Richman v. DeVal Aerodynamics, Inc.
This text of 183 A.2d 569 (Richman v. DeVal Aerodynamics, Inc.) is published on Counsel Stack Legal Research, covering Court of Chancery of Delaware primary law. Counsel Stack provides free access to over 12 million legal documents including statutes, case law, regulations, and constitutions.
Opinion
Jacob S. RICHMAN, Plaintiff,
v.
DeVAL AERODYNAMICS, INC., a Delaware corporation, John A. Baldinger, Joseph F. Carrasco, Edward Sawyer, George R. Eulo and John Bello, Defendants.
Court of Chancery of Delaware, New Castle.
Irving Morris, of Cohen & Morris, Wilmington, for plaintiff.
Clair John Killoran, of Killoran & Van-Brunt, Wilmington, and Frank B. Murdoch, of Schnader, Harrison, Segal & Lewis, Philadelphia, Pa., for appearing defendants.
SEITZ, Chancellor.
Plaintiff, stockholder of DeVal Aerodynamics, Inc. ("DeVal"), brought this action against DeVal and the five individual defendants who constitute its entire board of directors. All the defendants except Eulo answered the complaint. This is the decision after final hearing on plaintiff's prayer for a mandatory injunction to compel the corporation to call a special meeting of the stockholders under the pertinent by-law. The parties have agreed that there is no issue as to this court's jurisdiction.

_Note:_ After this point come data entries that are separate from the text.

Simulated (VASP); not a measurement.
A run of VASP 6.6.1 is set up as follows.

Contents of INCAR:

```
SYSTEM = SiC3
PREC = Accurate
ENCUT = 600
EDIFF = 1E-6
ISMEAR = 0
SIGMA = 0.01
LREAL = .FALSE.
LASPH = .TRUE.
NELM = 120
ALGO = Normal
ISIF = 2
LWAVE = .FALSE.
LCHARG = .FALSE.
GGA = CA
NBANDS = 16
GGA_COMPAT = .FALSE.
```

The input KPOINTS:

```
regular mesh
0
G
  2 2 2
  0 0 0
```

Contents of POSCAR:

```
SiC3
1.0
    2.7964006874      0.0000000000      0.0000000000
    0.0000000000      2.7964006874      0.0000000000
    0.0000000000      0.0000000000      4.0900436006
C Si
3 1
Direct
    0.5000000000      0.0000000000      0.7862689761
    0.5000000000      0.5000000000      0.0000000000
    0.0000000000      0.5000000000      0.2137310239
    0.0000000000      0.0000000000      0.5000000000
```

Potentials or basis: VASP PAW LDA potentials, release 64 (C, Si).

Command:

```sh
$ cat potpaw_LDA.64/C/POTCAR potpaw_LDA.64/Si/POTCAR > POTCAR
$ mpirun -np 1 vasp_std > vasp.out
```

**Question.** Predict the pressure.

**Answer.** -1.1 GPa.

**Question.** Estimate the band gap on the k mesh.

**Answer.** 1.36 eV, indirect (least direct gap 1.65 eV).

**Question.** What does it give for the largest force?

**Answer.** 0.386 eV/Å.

On May 29, 1962, plaintiff delivered to DeVal's president a written request ("Request") for a special meeting of the stockholders of DeVal. It was purportedly signed by the owners of a majority in amount of its outstanding stock, as required *570 by the by-law. The president, in effect, refused to honor the Request and this action followed.
The first two issues posed involve a question as to whether the requisite number of shares were represented in the Request for the call of the special meeting.
I first consider the shares listed on the Request in the name of Herbert A. Johnson, partner for Johnson Engineering Co. Defendants say they could not be counted for purposes of ascertaining the total number of shares because that stockholder signed at a date when he was not the registered owner. Admittedly, he was the registered owner at the time the Request was delivered to the corporation. In the margin next to the Johnson signature appears the date "5/16/62". There is nothing at the top of the margin to indicate what the date is supposed to signify but I think, in the setting, the corporate officials reasonably assumed that the date was the date that the stockholders signed the Request. However, the uncontradicted testimony was that the date was in fact inserted by plaintiff later and was erroneous; that the date of the actual signing was some days later than the date inserted and at a date subsequent to a time when the partnership became a registered shareholder. Because of my subsequent determination I need not evaluate this evidence.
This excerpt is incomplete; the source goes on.